Vectorization

A technique used to parallelize data parallel applications.
Aimed at computations operating on different portions of vectors while performing the same operations.
Relies on specific hardware.

awk is a line-oriented text processor.
Command structure:
- awk '{commands}'
- Commands within curly brackets are executed for each line.
- END {commands}: Commands executed at the end of processing all lines.
Example:
- Objective: Calculate the average of a specific field in a set of experiments.
- awk '{sum += $4} END {print sum / NR}'
  - $4: Refers to the fourth field in the line.
  - sum: A variable to accumulate the sum.
  - NR: Number of rows processed.
Corrected mistake: Using $ before variable names.
- sum is a variable and should not be prefixed with $. Only the fields in the line (numerical values) must have the $ sign in front.

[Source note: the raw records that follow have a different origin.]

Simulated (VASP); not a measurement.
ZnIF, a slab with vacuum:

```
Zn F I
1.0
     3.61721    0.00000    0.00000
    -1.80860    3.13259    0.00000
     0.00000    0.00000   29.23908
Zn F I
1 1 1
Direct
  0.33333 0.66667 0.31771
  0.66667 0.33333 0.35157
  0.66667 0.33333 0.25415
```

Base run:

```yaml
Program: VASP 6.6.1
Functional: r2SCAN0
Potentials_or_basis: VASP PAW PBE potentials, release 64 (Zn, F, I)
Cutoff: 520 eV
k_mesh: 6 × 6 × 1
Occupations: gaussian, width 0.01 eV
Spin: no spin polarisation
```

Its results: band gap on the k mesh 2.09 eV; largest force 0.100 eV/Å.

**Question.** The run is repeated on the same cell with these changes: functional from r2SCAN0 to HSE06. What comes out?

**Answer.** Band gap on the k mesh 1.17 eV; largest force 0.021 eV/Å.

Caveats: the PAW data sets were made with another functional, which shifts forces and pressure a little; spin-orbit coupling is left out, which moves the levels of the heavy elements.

Vectorization relies on SIMD (Single Instruction, Multiple Data) extensions in the assembly instruction set.
Assembly language:
- Low-level programming language for processors.
- Uses registers (e.g., r0, r1, r2).
- Instructions operate on registers (add, subtract, load, store, etc.).
- Example (ARM assembly):
  - add r0, r1, r2 (r0 + r1 -> r2, or r2 = r0 + r1, different syntax may apply).
- Memory access:
  - load (memory -> register), store (register -> memory).
  - Memory addresses can be specified using registers as base addresses with offsets.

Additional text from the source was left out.